Devers went 3-for-3 with a homer and two RBI in Wednesday's game against the Rays. Devers opened up the scoring Wednesday with an RBI single in the first inning. The youngster added a solo home run -- his first of spring -- in the third inning before capping his day with another single in the fifth frame. Devers has collected five hits in eight at-bats through a trio of Grapefruit League games.
Devers hired a nutritionist over the offseason and has focused on improving his conditioning throughout the winter, Chris Cotillo of MassLive.com reports. "I feel healthy right now," Devers said in January. "I think I'm in a good place. Last year, I had a lot of injuries and I think it was a product of the weight." Officially listed at six-foot, 237 pounds, Devers hasn't tracked his weight loss over the last few months, but Cotillo notes that the third baseman is noticeably slimmer than he was during his first two seasons with Boston. Conditioning issues may have contributed in part to Devers requiring three stints on the disabled list between last July and August, with a pair of hamstring injuries in particular proving problematic. The missed time coupled with a 44-point slide in batting average made Devers' sophomore season a disappointing one, but improved health and another year of experience should increase the 22-year-old's odds of tapping into more of his considerable upside in 2019.
Devers went 1-for-2 with a sixth-inning three-run homer during Boston's pennant-clinching 4-1 win over the Astros on Thursday. Devers hit his first home run of the postseason off Justin Verlander to provide the Red Sox with the winning margin. The 21-year-old is now 7-for-20 in the postseason, and has driven in seven runs after compiling a .240 average with 21 home runs and 66 RBI in the regular season.

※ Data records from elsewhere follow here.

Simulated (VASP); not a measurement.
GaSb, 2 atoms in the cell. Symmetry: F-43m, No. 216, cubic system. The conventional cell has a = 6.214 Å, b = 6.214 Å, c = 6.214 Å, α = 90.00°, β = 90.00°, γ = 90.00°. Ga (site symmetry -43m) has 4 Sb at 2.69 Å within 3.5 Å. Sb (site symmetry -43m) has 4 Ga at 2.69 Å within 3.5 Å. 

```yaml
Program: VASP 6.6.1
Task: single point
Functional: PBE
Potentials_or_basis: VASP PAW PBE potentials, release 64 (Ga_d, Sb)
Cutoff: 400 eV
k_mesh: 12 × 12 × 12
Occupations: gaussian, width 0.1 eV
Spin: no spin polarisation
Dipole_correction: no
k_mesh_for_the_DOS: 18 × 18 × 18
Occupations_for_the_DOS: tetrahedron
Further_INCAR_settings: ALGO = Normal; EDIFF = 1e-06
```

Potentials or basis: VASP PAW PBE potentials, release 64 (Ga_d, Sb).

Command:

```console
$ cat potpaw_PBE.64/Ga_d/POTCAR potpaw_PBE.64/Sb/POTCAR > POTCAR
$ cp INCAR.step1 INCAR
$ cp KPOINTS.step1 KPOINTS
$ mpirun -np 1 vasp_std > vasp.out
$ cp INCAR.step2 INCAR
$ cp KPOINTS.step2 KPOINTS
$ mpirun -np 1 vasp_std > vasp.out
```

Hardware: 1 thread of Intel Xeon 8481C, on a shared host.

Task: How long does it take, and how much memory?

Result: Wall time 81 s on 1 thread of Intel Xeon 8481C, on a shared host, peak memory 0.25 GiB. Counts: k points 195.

Devers will head to the bench for Game 3 of the ALCS against the Astros on Tuesday, Bob Nightengale of USA Today reports. Devers drew the start at the hot corner in Sunday's victory, but he'll head back to the bench with Eduardo Nunez expected to take over at third base. Devers is 4-for-10 with a walk, two RBI and four runs scored through three games this postseason. He'll certainly be an option to pinch hit in the later innings.